The European Union needs to close a loophole in its legislation governing
stablecoins or risk importing a major risk to financial stability, European
Central Bank President Christine Lagarde said on Wednesday.
In opening remarks to the European Systemic Risk Board’s annual conference,
Lagarde urged legislators to improve its current regulation on digital
currencies to address risks posed by so-called multi-issuance schemes, under
which an EU entity and a non-EU entity jointly issue fungible stablecoins.
“In the event of a run, investors would naturally prefer to redeem in the
jurisdiction with the strongest safeguards, which is likely to be the EU,”
Lagarde said. The EU’s Markets in Crypto-Assets Regulation (MiCAR) requires
immediate and cost-free redemption at par, which is not the case in the United
States.
“But the reserves held in the EU may not be sufficient to meet such concentrated
demand,” Lagarde cautioned, adding that new stablecoins create very familiar
liquidity management risks.
“That is why we must take concrete steps now,” Lagarde said. “European
legislation should ensure that such schemes cannot operate in the EU unless
supported by robust equivalence regimes in other jurisdictions and safeguards
relating to the transfer of assets between the EU and non-EU entities … We know
the dangers. And we do not need to wait for a crisis to prevent them.”
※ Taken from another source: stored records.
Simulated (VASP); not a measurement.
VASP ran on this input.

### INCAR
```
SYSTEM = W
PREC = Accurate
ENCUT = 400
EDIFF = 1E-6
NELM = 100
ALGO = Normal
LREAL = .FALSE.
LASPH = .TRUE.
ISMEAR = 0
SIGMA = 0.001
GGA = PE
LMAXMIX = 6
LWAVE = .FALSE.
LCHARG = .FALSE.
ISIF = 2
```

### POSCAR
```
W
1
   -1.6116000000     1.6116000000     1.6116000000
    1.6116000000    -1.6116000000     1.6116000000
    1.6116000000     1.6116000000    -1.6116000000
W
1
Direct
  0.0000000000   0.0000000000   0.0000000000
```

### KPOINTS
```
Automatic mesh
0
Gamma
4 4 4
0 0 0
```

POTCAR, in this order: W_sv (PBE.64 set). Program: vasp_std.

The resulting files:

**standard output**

Outsiders have also warned of the risks latent in the current setup. In a recent
op-ed, London Business School Professor Richard Portes said: “This is like
allowing depositors in a bank outside the bloc to redeem their deposits held in
the third country through its EU subsidiary. This would mean the European
supervisors of an EU subsidiary of a large global banking group would be
responsible for the solvency and liquidity of the entire group.”